As a result, the team at "The Crown" has had a lot of material to work with when it comes to telling Diana's story. Unfortunately, they don't always get things exactly right — but as we well know, the show is a fictitious recounting of a family's history. Here's everything "The Crown" gets wrong about Princess Diana.
Princess Diana and King Charles didn't have a post-divorce breakfast together
Princess Diana and King Charles had a notoriously up-and-down marriage, something that Season 5 of "The Crown" covers extensively. In the episode titled "Couple 31," the pair are shown sharing breakfast following the signing of their divorce papers and settlement agreement. In the scene, Diana cooks Charles eggs and the two chat about their marriage and how badly suited they were. One thing leads to another, and Charles walks out of the apartment while Diana is crying.
It's tough to know for sure if any such scene transpired in real life, but as the New York Post pointed out, there's definitely not a record of it. Diana and Charles weren't known for spending a tremendous amount of time around one another following their separation and divorce. Unfortunately, Diana's untimely death in 1997 meant that the two didn't have a lot of opportunity to get to know one another as co-parents (via Vogue).
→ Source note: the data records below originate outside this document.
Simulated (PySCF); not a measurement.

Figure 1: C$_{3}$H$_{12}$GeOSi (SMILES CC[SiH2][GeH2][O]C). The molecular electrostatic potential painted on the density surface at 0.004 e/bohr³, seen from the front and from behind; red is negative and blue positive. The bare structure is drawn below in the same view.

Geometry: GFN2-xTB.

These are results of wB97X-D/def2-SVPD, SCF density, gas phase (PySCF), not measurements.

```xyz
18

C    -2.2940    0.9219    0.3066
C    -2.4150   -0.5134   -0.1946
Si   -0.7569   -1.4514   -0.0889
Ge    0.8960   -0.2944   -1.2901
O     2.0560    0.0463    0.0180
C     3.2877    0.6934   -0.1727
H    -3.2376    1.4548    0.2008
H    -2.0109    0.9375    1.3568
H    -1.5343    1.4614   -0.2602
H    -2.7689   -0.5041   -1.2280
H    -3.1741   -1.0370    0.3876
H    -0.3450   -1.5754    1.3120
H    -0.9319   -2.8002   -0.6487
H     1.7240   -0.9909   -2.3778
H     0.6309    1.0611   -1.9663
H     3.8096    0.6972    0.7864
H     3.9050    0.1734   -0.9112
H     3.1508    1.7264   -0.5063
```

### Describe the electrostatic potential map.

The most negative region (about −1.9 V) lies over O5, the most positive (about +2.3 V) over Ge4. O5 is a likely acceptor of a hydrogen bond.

It's unknown if Princess Diana really warned Queen Elizabeth about her interview
Season 5 of "The Crown" is really packed with quite a few scandals, which is fair as the season covers one of the modern royal family's most dramatic time periods. As many know, in 1995 Princess Diana sat down for an interview with Martin Bashir of the BBC's "Panorama." Diana admitted more than anyone dared to imagine she might in the interview, particularly when it came to discussing King Charles' affair with Camilla Parker Bowles. As the New York Post pointed out, this is the interview in which Diana famously stated, "There were three of us in this marriage, so it was a bit crowded."
In the show, Diana is depicted asking for a meeting with Queen Elizabeth to tell her about the interview ahead of its release. Diana is quite emotional and tells the monarch that she hasn't ever felt supported by the royal family and that she's felt she was treated as if she was never part of it. In response, Elizabeth defends herself and the family and tells Diana that they've only tried to protect her. Diana is on the brink of cancelling the interview altogether, but decides not to.
Per the New York Post, there's no way to know if such a meeting took place because personal audiences with Elizabeth weren't recorded, and Diana and Elizabeth are no longer with us to verify or refute such a claim.
Princess Diana didn't consider the family's trip to Italy a second honeymoon
Season 5 of "The Crown" begins in part by focusing on a family trip that Princess Diana and King Charles take with their young sons. In an attempt to butter up the press and prove the marriage between Charles and Diana is okay, the trip is described in the media as a "second honeymoon." While Diana is shown in the series as being receptive to this branding, and perhaps even hopeful that it might be true, in real life Diana was under no such illusion.
As royal commentator Kinsey Schofield told Insider, it's very unlikely Diana herself would have described this period of her marriage to Charles as anything resembling a honeymoon. As Schofield put it, if Diana was ever to use such a term about the marriage, it would have been about the period of time before Prince Harry was born. She said, "It was a much happier time for the couple than the pregnancy of William."
This claim was backed up by Diana herself in a series of audio recordings used in the documentary "Diana: In Her Own Words." In one, Diana recalls the weeks before Harry was born as "the closest we've ever, ever been and the closest we'll ever be" (via Insider).
Princess Diana's first trip to Balmoral didn't go well
Season 4 of "The Crown" sees Princess Diana heading to the royal estate Balmoral in its second episode. At the time, Diana was brand-new to the family and to her relationship with King Charles. While the episode portrays the episode as a rousing success and indicates that the trip was part of the reason why Charles was encouraged to propose to Diana, the reality is that the trip was anything but easy for the future Princess of Wales.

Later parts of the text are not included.